Thermal output on PC compnants.

Posted: Sun Apr 03, 2016 1:26 am
by Nova2
When we rebuilt, the entire basement is set up with in-floor heating (same thing you described boiler system with water pumped through tubing). Sadly for what we spend on it, it remains off most of the time. I do not even remember firing it up this winter and it stayed lower 70s (F).
We used Fox-Blocks (insulated concrete forms) to build our basement with, so it is well insulated. Not to mention stout; 8" thick concrete walls (fiber-mix) with 1/2" re-bar going every 16" horizontally and vertically.

Geo-thermal heating/cooling was discussed while rebuilding, but we had enough on our plate getting the basement set up, and all the other crap going on at the time. (That will be a discussion for later this year when some things finally blow over)
We are also up against some other problems trying to find a clean area to go since the shit-head we got for cleanup dug a shit-ton of holes and burred the debris shallow (this guys idea of 4' deep is around 1-2'). Ran into that when we had to install a leach-bed. I do not even think that thing is technically legal since it is over a junk hole with a big-ass cavity in the derbies when we trenched a leg for the leach-field, but I do not think the inspector wanted to get into the middle of that one either.
There is a guy in town that did that for some of his shops with geo-thermal heating/cooling, and he likes it very well. He is also into digging wells and the shop makes repair-parts and repairs mud-pumps, so he had a majority of the equipment on hand to do the work.
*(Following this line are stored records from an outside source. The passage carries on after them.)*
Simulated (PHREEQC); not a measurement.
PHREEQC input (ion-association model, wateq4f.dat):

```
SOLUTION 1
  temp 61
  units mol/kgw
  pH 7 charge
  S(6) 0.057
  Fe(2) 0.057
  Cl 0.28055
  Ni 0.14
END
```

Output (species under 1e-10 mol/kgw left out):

I looked at the info in the links. Our trencher attachment is 4', frost-line for my area is rated at 5' and during some of the coldest years waterlines 5.5' deep have been known to freeze and bust open. It was actually purchased for running electrical and data-cable, water-lines was an after thought.
Which is another issue I am going to have to tackle is getting the coolant too cold in the winter. Anti-freeze or glycol will cure the problem of coolant freezing, but not sweating. I am thinking about several loops (3-4) and just automate it with a micro controller to bypass the loops as needed to sustain the coolant above dew-points.
For those of you who have not played around with micro-controllers, I would suggest picking up an Arduino, If your going to just start off tinkering and learning I would recommend just getting an Uno and spending $25 on a SainSmart kit and expand from there. I do have a nice little electronics collection for my arduinos, so if you need some components or ICs for your projects don't be afraid to ask, I might have some spares.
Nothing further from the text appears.